KAIST opened a 5 day summer school from July 22nd to 25th with the topics of combinatorics and algorithms. I got to know about this through a friend, and once I heard about it, there was no way I wasn’t going. So I went, along with some of my friends, and it was a blast. I learnt so many new things with so much depth, from stuff I have heard of to things I have never known even existed. I also got to meet and talk with people who were experts on the field. Overall all the lectures were super fun and interesting, and once it was all over, all I wanted was for it to last a little longer.
Everyday there were two lectures from two professors, except on the first day where only one professor gave the lecture. Professor Chien-Chung Huang’s lecture was on combinatorial optimization, where he taught about flows and cuts, matching problems, matroids, and Gomory-Hu trees. Professor Sebastian Wiederrecht’s lecture was called From treewidth to grid minor theorem, where he taught about tree decompositions, tree width, grid minor theorem, and so on. At the end of each day, excluding the last day, we were handed out a few exercises to think and solve with in a group of at most six, and an hour where each group could share their solutions and thoughts.

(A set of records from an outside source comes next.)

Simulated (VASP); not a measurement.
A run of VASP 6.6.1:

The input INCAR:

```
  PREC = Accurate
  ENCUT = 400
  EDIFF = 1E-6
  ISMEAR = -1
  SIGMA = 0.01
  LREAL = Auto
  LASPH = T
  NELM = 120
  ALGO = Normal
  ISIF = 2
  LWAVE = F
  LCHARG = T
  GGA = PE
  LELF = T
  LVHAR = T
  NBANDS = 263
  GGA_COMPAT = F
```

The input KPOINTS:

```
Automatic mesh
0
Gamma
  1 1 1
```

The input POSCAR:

Starting from this post, I plan on uploading a total of 9 posts(could be less, could be more) where I try to organize everything I have learnt, because I learnt a lot, and strongly felt the need to organize everything. Each post will contain the stuff taught from each lecture on each day by one of the professors. More specifically, I plan to organize everything like the following:
- The max flow - min cut problem
- Matching in bipartite graphs
- Matching in general graphs
- Matroids
- The Gomory-Hu tree
- Tree decomposition and treewidth
- Computing tree decompositions of small width
- The grid theorem
- Exluding odd structures
The first 5 are from the lecture by Chien-Chung Huang, and the latter 4 are from the lecture by Sebastian Wiederrecht. This is kind of ambitious for me, but I think I can get it done. I also plan to explain the practice problems given, but there are problems that I wasn’t able to solve. Now without further ado, lets begin.
Introduction
This post will be looking at the max flow - min cut problem. We start by defining the problem, then looking at some theorems on solving the problem. We then look at an algorithm called the Preflow-Push Algorithm (also known as the Push-Relabel Algorithm) that solves the max flow problem, as well as prove why it works.
Problem Definition
We start by defining the max flow and min cut problems, starting with max flow.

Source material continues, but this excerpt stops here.